Joey Hess has a collection of general purpose Unix utilities called
moreutils. This is available on pretty
much every Linux distribution I know of under the unsurprising package name
moreutils
. There are a few good things in here, but my favorite by far is the
sponge(1)
command.
Explaining what sponge is and why it's useful is easiest with an example.
Suppose that you've done some complex shell pipeline and redirected the output
to a file called file.txt
. You realize that you've accidentally included some
extra lines in the file, and you want to remove them using grep
. Conceptually
what you want to do is:
# incorrectly try to remove lines from file.txt
grep -v badpattern file.txt > file.txt
The issue is that this doesn't work---or at least, it doesn't do what you might
expect. The problem is that when you use the >
operator in bash it immediately
opens the file for writing, truncating it. This happens before the first part of
the pipeline runs: in this case, before the grep
command is invoked. This
means that when grep
runs it will see file.txt
as an empty file and
consequently this shell invocation will always leave you with an empty file.
One way to fix this is to use an intermediate output file, perhaps like this:
# correct version, using a temporary file
grep -v badpattern file.txt > tmp.txt
mv tmp.txt file.txt
This works because the output is fully written to a new file before replacing the input file. But it's two steps, and if you're like me you're likely to end up with a lot of random semi-processed files that you need to clean up later.
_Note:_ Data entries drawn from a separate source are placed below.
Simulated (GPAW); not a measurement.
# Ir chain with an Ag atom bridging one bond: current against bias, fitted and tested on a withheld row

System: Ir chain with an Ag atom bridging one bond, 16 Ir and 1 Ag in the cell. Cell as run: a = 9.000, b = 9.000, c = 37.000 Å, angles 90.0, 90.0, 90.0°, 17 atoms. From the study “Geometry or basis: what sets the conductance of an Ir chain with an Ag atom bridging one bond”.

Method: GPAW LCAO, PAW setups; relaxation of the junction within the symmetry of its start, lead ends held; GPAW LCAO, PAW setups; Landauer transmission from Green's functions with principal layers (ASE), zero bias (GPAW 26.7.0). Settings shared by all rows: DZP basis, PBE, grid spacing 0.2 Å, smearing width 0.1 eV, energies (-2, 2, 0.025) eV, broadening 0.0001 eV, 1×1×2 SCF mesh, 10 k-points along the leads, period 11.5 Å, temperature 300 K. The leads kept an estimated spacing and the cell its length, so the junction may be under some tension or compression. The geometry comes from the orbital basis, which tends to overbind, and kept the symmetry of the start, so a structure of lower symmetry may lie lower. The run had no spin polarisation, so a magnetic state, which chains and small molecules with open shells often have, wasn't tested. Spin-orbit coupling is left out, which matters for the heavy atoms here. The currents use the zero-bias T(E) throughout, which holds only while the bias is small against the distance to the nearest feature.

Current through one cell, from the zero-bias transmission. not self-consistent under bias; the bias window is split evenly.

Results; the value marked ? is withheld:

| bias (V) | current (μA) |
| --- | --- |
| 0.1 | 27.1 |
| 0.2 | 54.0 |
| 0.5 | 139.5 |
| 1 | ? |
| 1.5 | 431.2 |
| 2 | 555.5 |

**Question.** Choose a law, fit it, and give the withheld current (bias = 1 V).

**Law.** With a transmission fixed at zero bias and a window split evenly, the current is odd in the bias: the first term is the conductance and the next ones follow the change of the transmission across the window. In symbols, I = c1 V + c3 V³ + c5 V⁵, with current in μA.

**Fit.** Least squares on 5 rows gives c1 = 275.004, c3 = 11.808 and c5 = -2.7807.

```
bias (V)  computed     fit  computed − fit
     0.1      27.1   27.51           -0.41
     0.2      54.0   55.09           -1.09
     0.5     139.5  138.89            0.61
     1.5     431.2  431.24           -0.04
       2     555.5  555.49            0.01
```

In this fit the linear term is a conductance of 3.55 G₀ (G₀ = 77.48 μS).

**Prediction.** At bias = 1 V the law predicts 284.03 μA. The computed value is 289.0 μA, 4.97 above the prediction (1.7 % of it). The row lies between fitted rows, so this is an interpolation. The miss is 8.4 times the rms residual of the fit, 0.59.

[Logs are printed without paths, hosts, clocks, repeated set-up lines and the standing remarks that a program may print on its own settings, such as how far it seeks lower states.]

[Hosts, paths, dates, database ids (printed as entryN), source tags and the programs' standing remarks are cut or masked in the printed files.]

There's a better way to do this using sponge. You do it like this:
# correct version, using sponge
grep -v badpattern file.txt | sponge file.txt
What happens here is that sponge will buffer all of the data it gets on stdin
into memory. When it detects the EOF condition on stdin it will then write all
of the data it buffered to a file named by its argument. By convention you would
use the input file as this argument. The end result is that file.txt
won't be
truncated until after it's been fully read by the left hand side of the pipe.
The only caveat to be aware of is that because the output is first buffered into
memory, you may run into problems if the output file is too large (i.e. larger
than the amount of free memory you have). However I've very rarely found that to
be the case, and I'm a happy regular user of sponge.